Returning home in October 2016 from Japan reminded me of how much my dad, Yoneto Nakata, loved me.

Even though his life was cut short, he had accomplished so much.  My dad was a World War II veteran of the U.S. Army.  He volunteered for the Military Intelligence Service, a top-secret unit of the Japanese American soldiers fluent in the Japanese language, while his cousins were shipped to Jerome internment camp.

Yoneto Nakata, a soldier with Military Intelligence Service, married Yaeko Niikura in Japan in 1947. He died in 1948 when the author was just six months old. 

After WW II, Dad met and married my mom, Yaeko Niikura, in Japan, where he worked as a civilian interpreter for Gen. Douglas MacArthur’s government. I was born later in Asakusa on New Year’s Day of 1948. They left for America in search of a better life while I stayed in Japan with my grandparents.

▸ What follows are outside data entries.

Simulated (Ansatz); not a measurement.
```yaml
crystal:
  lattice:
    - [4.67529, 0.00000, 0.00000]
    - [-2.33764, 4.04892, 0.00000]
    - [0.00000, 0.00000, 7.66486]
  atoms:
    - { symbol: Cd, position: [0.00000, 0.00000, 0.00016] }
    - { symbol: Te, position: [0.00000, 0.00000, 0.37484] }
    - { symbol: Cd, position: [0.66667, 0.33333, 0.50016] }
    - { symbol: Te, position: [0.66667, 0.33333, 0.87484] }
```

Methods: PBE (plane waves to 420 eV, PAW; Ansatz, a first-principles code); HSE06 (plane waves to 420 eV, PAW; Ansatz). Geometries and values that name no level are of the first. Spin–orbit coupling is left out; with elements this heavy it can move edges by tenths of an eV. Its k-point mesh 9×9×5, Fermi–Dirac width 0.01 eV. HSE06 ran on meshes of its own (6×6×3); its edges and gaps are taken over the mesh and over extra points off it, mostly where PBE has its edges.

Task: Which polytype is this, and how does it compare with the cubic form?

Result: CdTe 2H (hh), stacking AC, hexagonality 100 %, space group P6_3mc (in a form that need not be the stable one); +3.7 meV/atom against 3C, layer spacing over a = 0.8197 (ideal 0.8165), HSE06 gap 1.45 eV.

Before Dad left for America, he recorded my birth in the Japanese registry. Dad suddenly died at the age of 29 in California on May 28, 1948.  He left his wife a widow at 21 in America and his only daughter, Mary, just six months old in Japan. Life would change for me.

I was 2 years old when Mom brought me to America. Mom remarried with a new husband and a baby sister for me. Once I got older, my mom began to talk about my dad and showed me photos of him, his relatives, and his military documents. One photo was Dad’s funeral at Evergreen Cemetery in Los Angeles. I saw an American flag draped over a casket with several Nisei soldiers standing at attention and my mom in black, looking so somber and stoic. His American flag was passed to Mom and eventually came to me.

Yoneto's military funeral at Evergreen Cemetery, Los Angeles, 1948.

After Mom’s death, I collected my dad’s military medals, met many humble and courageous Nisei veterans from Go For Broke and wrote stories about my dad in The Rafu Shimpo, the Japanese American National Museum, and Discover Nikkei. Writing helped to fill the emptiness of not having dad there for me.

Dad missed attending my graduations from high school and college, becoming an elementary school teacher, walking me down the aisle on my wedding to John Sunada, and seeing his grandsons, James and David. These are accomplishments that my dad had hoped for me. I realize that my strength, courage, and fortitude came from my parents, especially Dad. I would not change a thing. I have learned more about myself through knowing them.

With the help of my husband and his cousin, Masahiro Sunada, in Hiroshima, I was able to obtain my koseki, locate my dad’s only living 90-year-old cousin, Sayoko Dehari, and the ohaka (grave) of my dad and his parents, Suetaro Nakata and Rie Dehari.

Sunada visits with Sayoko Dehari, her father's only living cousin.

Masahiro found out that my dad’s ohaka, located at the Renkoji Temple, had not been visited for a number of years and their ashes were earmarked to be moved into a potter’s field. My heart was crushed and broken to know that Dad was abandoned by his relatives. I would not abandon him too.

Being a Jodo Shinshu sect member and having Rev. Mutsumi Wondra’s letter of introduction from OCBC (Orange County Buddhist Church), I was welcomed as a member of the Renkoji Temple.  The priest then performed a memorial service for the Nakata family. My wish was for Dad’s ashes to be brought home to America and to leave my grandparents’ ashes in the ohaka.  Dad’s 90-year-old cousin was delighted that I was bringing Dad home.

Family members and the priest at Memorial Services at Renkoji Temple.

Finally, I was granted all my wishes. Being a member of the Sunada family, Masahiro promised to visit the ohaka for me. My heart became filled with gratitude, appreciation, and love.

Now, it’s my turn to take care of Dad in America. I had purchased two plots—one for myself and my husband and the other for my beloved ones—at Rose Hills, CA in 2004.  The marker on the first plot reads “Beloved Grandmother, Kichi Niikura” who cared for me in Japan, and “Beloved Father, Yoneto Nakata.”  Knowing that my dad will be buried next to me when I pass on will give me comfort that I will see him in the next life.

Rose Hills Cemetery in Whittier, CA.

After reviewing my koseki and talking to my dad’s only cousin, I realize that I am the last of the Nakata family. My bloodline end with me. Yet, I have found a loving family who helped me bring Dad home and welcomed me whole heartily into their family, the Sunadas.  My life has come to a full circle and is now complete with a happy ending.

John and Mary Sunada visit the Nakata family gravesite in Hiroshima.